Rod Dreher has waddled in late, his Tevas flapping, and taken to writing about Andrei Rublev, the great Russian (and Great Russian!) filmmaker Tarkovsky’s 1966 meditation on Russian history, Russian art, and Russian faith.
I’ve long criticized Dreher as a paleocon opportunist, a Johnny-come-lately who walks a path that stronger, better men broke long before he minced onto the scene, trailing the scents of the cosmopolitan Brooklyn in which he long made his home. (Among those scents: the funk of Borough Park dried whitefish, the tang of Atlantic Ave. curries, the stench of roast goat from Caribbean Day orgies.)
Dreher has had the luck, or cunning, to be not the first man on the paleocon scene, but the second. Because it’s never the pioneer who realizes worldly rewards from the new ground he uncovers. It’s rather the man—on the make, sniffing for the main chance—who follows that pioneer.
And so it is that Dreher is making a fine living writing top-selling books on paleocon themes, while the great genius progenitors of paleoconservatism struggle, if not in obscurity, at least in a tax bracket that Dreher must smirk at from his Louisiana redoubt.
Take the erudite scholar and super-successful academic Dr. Daniel Larison, for example.
Dr. Larison holds a tenured chair at Yale, and so has little to complain about. But this stern, snuffling gray eminence of Russo-American paleoconservatism, this omniscient intellectual giant who boldly broke the wood that that Dreher now carves—I wonder whether Dr. Larison doesn’t, after a hard afternoon’s laboring over Old Slavonic codices in his New Haven offices, ever begrudge Dreher the latter’s facility as a populizer of Larison’s own ideas. Or begrudge him the ease with which he—Dreher—can conjure a shekel out of our culture’s corrupt, unnourishing air.
But why am I talking about Dr. Larison? What about Mr. Harris?
The truth is that I’ve done my own part to bull a first path through forbidding snows. I was living the Benedict Option, and dedicating myself to Russian Orthodoxy and Russian imperialism and chauvinism, back when a pre-Orthodoxy Dreher was still an adept of the Sow of Rome and maybe, for all I know, even an apologist for the Sow’s pervert clergy.
I was also writing about Andrei Rublev long ago, probably before Dreher, a typical American provincial under his scrim of erudition, had even heard of it. (I cited it as evidence of the superiority of Russian culture over our denatured American “culture.”)
And now Dreher—like Captain Antonov in the well-known Russian folktale about Syphilitic Porfiry’s adventures in Stinking Lyuba’s Pskov brothel—has been the “second man in.” He’ll probably land a book deal to write about Andrei Rublev—while I will not.

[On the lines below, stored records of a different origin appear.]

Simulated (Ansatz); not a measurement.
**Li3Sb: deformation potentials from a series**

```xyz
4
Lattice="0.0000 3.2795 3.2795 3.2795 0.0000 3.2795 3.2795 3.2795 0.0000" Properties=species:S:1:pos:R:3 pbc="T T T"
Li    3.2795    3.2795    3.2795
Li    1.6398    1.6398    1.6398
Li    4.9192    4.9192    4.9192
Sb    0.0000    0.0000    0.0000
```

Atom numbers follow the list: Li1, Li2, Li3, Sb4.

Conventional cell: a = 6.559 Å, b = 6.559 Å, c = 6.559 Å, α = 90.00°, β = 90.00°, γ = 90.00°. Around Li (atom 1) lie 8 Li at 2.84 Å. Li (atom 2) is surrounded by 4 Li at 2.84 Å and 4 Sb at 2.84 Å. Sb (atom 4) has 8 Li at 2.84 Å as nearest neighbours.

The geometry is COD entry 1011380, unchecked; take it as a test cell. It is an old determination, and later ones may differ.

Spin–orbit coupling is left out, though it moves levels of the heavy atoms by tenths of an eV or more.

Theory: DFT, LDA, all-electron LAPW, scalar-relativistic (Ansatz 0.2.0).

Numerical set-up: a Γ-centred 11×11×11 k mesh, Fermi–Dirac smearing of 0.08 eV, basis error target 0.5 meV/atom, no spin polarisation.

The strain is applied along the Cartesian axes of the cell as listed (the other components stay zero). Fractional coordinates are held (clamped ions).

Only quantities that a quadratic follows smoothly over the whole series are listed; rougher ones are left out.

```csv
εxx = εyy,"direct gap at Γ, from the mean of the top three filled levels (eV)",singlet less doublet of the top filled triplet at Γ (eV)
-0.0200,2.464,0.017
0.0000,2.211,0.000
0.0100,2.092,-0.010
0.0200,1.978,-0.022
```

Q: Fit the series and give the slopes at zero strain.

Yet Mother, hearing me kvetch (as Dreher might put it), offered me a cheering thought last night. We were in bed and she was “using her hand” in imitation of that nightly ministration that Russian peasant wives have traditionally offered their husbands after a hard day’s work (hard work on the wife’s part, that is). Grunting with exertion, she asked me: Shouldn’t I be proud that the Drehers of the world imitate me? That I function as something like an assignment desk for them? Aren’t I setting the agenda for American paleocon intellectual work? Isn’t there dignity in being first, even if obscurely? Aren’t I a sort of John the Baptist for the paleocon dispensation, prophetically spreading the early word?
I take her point. I need to come to terms with my fate. The Lord, in His wisdom, seems to have consigned me to a life of—in the words of St. Ignaty of Severo-Kolyma, patron saint of heroic NKVD agents—“squirting my seed in the first blooming soil of the March-tide.”